Two MPs speak out on live export outrage: Kelvin Thomson, Jill Hall.
On October 23, 2014, Jill Hall, MP, Federal Member for Shortland, and Kelvin Thomson MP, Federal Member for Wills, voiced their outrage at the sickening cruelty to Australian animals in Gaza, Jordan and Kuwait could have been avoided if the Agriculture Department had acted on the massive catalogue of evidence they've been presented with over the past year.
Their joint media release pointed out that export company Livestock Shipping Services (LSS) is yet again implicated in this cruelty. LSS is actually written on eartags of Australian bulls in Gaza. Australian bulls in Gaza are being stabbed to death while fully conscious. LSS is the same company responsible for regulatory breaches in Gaza last year, and implicated in regulatory breaches in Jordan.
It is a disgrace that the Department can "investigate" these breaches indefinitely and take no action. It makes a laughing stock of claims by the government and the industry that the ESCAS system is working. The ESCAS system is supposed to make exporters accountable for the fate of the animals. It is doing nothing of the kind. The government is overseeing a regulatory system which is failing in its core mission to protect Australian animals from brutal treatment.
The Agriculture Department Secretary should not give a permit to the LSS ship Maysora, currently docked in Adelaide, to take cattle and sheep to the Middle East. The Secretary could not possibly be satisfied that this exporter has an appropriate compliance record, or that no animals will be subjected to animal cruelty.

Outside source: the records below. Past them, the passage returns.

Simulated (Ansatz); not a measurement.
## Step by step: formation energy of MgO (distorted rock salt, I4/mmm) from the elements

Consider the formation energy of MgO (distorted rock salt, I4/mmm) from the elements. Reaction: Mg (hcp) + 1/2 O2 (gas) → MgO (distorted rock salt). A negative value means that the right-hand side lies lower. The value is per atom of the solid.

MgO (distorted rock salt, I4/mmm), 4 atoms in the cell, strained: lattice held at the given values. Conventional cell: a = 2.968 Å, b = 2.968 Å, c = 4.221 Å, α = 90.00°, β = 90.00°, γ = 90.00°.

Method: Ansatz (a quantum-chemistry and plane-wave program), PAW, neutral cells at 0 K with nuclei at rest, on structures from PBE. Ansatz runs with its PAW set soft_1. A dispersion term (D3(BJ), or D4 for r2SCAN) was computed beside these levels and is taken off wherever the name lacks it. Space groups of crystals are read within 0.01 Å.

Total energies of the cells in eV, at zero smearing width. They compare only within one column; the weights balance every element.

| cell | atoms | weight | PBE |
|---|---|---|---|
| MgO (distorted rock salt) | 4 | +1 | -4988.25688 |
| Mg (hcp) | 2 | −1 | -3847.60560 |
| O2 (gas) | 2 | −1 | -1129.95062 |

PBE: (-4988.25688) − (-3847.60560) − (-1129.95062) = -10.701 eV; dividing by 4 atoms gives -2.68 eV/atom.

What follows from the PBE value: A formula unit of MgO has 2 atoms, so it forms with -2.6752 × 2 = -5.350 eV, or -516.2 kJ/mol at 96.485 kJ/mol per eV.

Meat and Livestock Australia should be required to report breaches immediately to the Department rather than tip off the exporters.
The export companies responsible for these outrages should have their licences to operate suspended while they are under investigation, and breaches of the ESCAS should result in prosecution. Until real penalties are handed out nothing is going to change.
The Agriculture Minister said last year 'you don't shut the road if someone speeds'. Indeed, but you do take the licence off repeat offenders.